Request feature: PAR2 support (tricky, read inside)

Post Reply
JimKi
Posts: 7
Joined: Tue Apr 22, 2003 3:12 pm
Contact:

Request feature: PAR2 support (tricky, read inside)

Post by JimKi »

Ok, i just hope that what i'm trying to do isn't already included with the current version of newspro.... let me explain

We are all acquainted with PAR files, this is really an interesting way to fill missing archives posted in the binary newsgroups

Now some smart people go further with PAR2 !

For the ones not knowing how it works, let me explain quickly:

Imagine that you have an anime episode, packed with winrar, 15 archives of 20'000'000 bytes each

With normal PAR system, if you have a single part of archive #9 missing or bad you can regenerate it with a single P01 file of 20'000'000 bytes, if another part is missing in archive #3, you need P01 & P02 of 40'000'000 etc....

Now with the new PAR2, archives are chunked :-)

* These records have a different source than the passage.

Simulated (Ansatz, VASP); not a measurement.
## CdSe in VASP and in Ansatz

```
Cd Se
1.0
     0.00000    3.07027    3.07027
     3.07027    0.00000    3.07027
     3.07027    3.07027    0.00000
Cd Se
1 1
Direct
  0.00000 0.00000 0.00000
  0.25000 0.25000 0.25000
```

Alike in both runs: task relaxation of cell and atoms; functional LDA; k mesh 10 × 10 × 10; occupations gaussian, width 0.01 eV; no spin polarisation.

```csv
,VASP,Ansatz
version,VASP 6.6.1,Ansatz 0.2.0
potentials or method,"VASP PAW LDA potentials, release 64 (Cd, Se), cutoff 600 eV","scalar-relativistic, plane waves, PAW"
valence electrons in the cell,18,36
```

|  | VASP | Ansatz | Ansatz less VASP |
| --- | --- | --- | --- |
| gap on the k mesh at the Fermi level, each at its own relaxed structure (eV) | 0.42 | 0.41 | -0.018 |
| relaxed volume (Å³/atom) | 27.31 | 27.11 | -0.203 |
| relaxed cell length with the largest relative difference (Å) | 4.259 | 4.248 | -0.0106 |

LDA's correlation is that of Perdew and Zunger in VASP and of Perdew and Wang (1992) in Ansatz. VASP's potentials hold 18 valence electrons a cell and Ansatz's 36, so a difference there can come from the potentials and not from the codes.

This means that if you have the 15 archives with only some bytes missing inside one of them (let's say you miss a part in the archive #9) you can analyse how many bytes are bad or missing and download only the required PAR2 chunks

So if only 2 chunks are bad in the #9, you just download a small file of say only 0.5 Mbyte and you can repair the WHOLE archive set

If there are plenty of missing parts, you can theorically repair any number of missing chunks with a small amount of data, meaning that you can repair 3 missing/bad archives with only 8 chunks, 1 or 2 MBytes in total !!!!

To compare with actual PAR system, it's like if you have 10'000 small archives with only 3 or 4 missing and you can just download only 4 small PAR files to repair them. Of course you don't see them, everything is handled by the new PAR2 system !!! great !!!

Now how to make it work with newspro, that's the tricky question

Currently the only way i see is to un-activate the multi-part messages support, save EACH part separately, RECONSTRUCT the whole archive, by putting fake parts where they are missing and finally you can use the PAR2 system to repair the set.... pffff, not really easy

Is there a way to save quickly a whole file with filling zeroes to replace missing/bad parts ?

Help me, i don't know how to do this without becoming crazy... especially with people splitting in 105 parts with stupid posting-software
alex
Posts: 4514
Joined: Thu Feb 27, 2003 5:57 pm

Post by alex »

are you sure you need to fill missing parts with zeros?

i had some email communication recently about the matter and since i'm busy with something i asked the person to check whether it works when bytes are missing (so the offset changes in the middle of the file, not just some bytes are changed but offsets preserved).

the reply i got it works with missing bytes (probably par2 remember a few starting bytes and hash so it can find the right chunk even if it is misplaced).

so all what you need is to download all available bodes, save the attachment (with some parts missing) and apply the par2.

the method is problematic since usually there is excessive number of incompletes and it may be not trivial to find what you need, the former par method has the advantage of not going through a pile of garbage.

if the user has mistaken about the offsets - let me know and i'll check it myself, the problem here is only yEnc supplies offset but the real question (with yEnc since otherwise nothing is available) is whether one can rely on it, as to newspro i'm sure, as to other posters - i'm not, since the parameter may not be used so its value might be incorrect, also for some types of attachments zero fill may create problems when playing such a file directly.
JimKi
Posts: 7
Joined: Tue Apr 22, 2003 3:12 pm
Contact:

RIGHT :-)

Post by JimKi »

You're right, incredible, why didn't i try this before lol

I tested it and it works well, i wonder how they did that. Anyway it means the guys doing PAR2 thinked really hard.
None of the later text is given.